Makini’s early exposure to concert dance was through African dance and capoeira performances on California college campuses where their Pan-Africanist parents studied and worked. They began dance training in college with Umfundalai, Kariamu Welsh’s contemporary African dance technique. Makini's work is influenced by various sources, including early informal family dance parties; technical training in contemporary African dance, contemporary dance, and performance; sociological movement research; and anatomy study.
In 2019, Makini received a Foundation for Contemporary Arts Emergency Grant to perform terrestrial during the American Realness festival at the Bronx Academy of Art and Dance. This piece explored an ongoing theme in their work, an examination of humans as earth and Black humans as having a long, continuing terrestrial history that far precedes and will outlive white supremacy’s oppressions. Since 2010 they have been co-creating the Let ‘im Move You series of performance and visual works around J-Sette performance and culture with Jermone Donte Beacham.

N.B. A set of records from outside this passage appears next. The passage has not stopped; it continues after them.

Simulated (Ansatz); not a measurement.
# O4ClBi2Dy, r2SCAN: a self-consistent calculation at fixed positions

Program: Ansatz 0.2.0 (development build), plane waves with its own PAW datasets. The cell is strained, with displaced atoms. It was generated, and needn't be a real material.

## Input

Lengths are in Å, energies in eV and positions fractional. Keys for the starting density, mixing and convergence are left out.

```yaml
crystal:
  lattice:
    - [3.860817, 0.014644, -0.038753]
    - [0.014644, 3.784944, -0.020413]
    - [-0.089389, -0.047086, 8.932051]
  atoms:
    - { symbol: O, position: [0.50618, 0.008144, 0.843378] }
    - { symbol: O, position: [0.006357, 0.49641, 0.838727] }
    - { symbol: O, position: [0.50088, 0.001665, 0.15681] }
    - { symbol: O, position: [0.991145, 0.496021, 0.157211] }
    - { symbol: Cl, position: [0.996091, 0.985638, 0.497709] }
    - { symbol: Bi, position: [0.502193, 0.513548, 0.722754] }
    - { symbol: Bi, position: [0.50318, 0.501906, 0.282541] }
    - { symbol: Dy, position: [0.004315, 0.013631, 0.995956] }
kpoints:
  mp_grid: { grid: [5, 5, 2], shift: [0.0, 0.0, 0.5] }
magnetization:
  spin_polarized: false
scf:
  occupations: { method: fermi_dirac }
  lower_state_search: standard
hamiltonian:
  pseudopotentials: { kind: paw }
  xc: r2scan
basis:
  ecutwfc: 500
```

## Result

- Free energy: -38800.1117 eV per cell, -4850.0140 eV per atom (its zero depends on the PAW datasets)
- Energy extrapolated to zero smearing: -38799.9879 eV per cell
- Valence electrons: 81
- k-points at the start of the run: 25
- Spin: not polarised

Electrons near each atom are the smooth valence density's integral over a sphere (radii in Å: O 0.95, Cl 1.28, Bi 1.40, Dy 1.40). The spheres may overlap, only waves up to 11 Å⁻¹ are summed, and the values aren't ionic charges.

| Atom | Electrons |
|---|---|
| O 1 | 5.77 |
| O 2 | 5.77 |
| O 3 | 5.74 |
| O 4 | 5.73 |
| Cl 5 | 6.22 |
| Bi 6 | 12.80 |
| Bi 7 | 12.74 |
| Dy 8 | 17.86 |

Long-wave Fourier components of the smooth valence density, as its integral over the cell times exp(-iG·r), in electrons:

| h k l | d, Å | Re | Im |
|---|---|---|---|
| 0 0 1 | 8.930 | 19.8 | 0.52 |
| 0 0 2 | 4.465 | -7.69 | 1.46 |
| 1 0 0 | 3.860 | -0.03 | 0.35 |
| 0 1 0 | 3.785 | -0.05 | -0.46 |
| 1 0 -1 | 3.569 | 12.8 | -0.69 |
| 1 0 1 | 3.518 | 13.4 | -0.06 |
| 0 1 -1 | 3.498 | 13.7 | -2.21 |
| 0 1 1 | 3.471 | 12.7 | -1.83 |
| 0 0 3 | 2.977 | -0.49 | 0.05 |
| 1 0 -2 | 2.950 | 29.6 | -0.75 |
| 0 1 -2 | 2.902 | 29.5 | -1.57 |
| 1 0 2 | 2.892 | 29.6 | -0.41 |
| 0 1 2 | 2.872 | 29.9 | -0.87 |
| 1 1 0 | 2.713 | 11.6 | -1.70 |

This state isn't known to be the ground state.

Collaboration is often essential for Makini's work, for which nurturing small communities through equity is a central working ethos. They have previously danced with Marianela Boán, Silvana Cardell, devynn emory, Emmanuelle Hunyh, Tania Isaac, Ligia Lewis, Kun-Yang Lin, C. Kemal Nance, Marissa Perel, Leah Stein, Keith Thompson, Kate Watson-Wallace, Reggie Wilson, Jesse Zaritt, and Kariamu Welsh (as a member of Kariamu & Company: Traditions). As a performer, they have collaborated with Merián Soto.
Makini has received various awards including a Pew Center for Arts & Heritage Fellowship (2012), an Independence Foundation Fellowship (2016), a Sacatar Foundation Brazil, Sacatar Residency Fellowship (2017), and the Queer! Art Prize for Let ‘im Move You: This Is a Formation (2019).
Makini holds a B.A. from Swarthmore College and an M.F.A. from Temple University. They were also an Assistant Professor of Dance at Swarthmore College from 2009-2018.